The second processor will handle Records
produced by the ExcelExtract
to index them into elasticsearch
# add to elasticsearch
- processor: es_publisher
component: com.hurence.logisland.processor.elasticsearch.BulkAddElasticsearch
type: processor
documentation: a processor that trace the processed events
configuration:
elasticsearch.client.service: elasticsearch_service
default.index: logisland
default.type: event
timebased.index: yesterday
es.index.field: search_index
es.type.field: record_type
3. Launch the script¶
For this tutorial we will handle an excel file. We will process it with an ExcelExtract that will produce a bunch of Records and we’ll send them to Elastiscearch Connect a shell to your logisland container to launch the following streaming jobs.
For ElasticSearch :
docker exec -i -t logisland bin/logisland.sh --conf conf/index-excel-spreadsheet.yml
4. Inject an excel file into the system¶
Now we’re going to send a file to logisland_raw
Kafka topic.
For testing purposes, we will use kafkacat, a generic command line non-JVM Apache Kafka producer and consumer which can be easily installed.
Note
Sending raw files through kafka is not recommended for production use since kafka is designed for high throughput and not big message size.
The configuration above is suited to work with the example file Financial Sample.xlsx.
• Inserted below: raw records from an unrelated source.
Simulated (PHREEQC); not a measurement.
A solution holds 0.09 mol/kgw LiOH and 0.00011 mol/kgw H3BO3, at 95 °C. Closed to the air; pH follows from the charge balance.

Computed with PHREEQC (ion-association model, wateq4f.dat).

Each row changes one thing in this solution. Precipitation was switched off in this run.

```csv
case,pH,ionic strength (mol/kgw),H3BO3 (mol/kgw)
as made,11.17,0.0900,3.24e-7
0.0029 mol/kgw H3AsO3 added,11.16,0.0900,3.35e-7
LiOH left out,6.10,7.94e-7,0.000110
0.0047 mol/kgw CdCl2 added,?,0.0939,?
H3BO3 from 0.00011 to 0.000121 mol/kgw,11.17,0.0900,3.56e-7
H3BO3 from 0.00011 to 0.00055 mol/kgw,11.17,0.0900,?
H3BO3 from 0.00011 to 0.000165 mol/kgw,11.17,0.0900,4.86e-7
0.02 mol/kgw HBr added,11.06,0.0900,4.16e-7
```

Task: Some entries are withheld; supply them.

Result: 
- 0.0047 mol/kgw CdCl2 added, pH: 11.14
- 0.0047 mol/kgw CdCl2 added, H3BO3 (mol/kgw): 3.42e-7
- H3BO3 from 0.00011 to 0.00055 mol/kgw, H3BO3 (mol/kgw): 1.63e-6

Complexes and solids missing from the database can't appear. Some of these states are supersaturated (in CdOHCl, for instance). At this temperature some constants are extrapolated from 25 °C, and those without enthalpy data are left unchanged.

Let’s send this file in a single message to LogIsland with kafkacat to logisland_raw
Kafka topic
kafkacat -P -t logisland_raw -v -b sandbox:9092 ./Financial\ Sample.xlsx
5. Inspect the logs¶
Kibana¶
With ElasticSearch, you can use Kibana.
Open up your browser and go to http://sandbox:5601/ and you should be able to explore your excel records.
Configure a new index pattern with logisland.*
as the pattern name and @timestamp
as the time value field.
Then if you go to Explore panel for the latest 5 years time window. You are now able to play with the indexed data.
Thanks logisland! :-)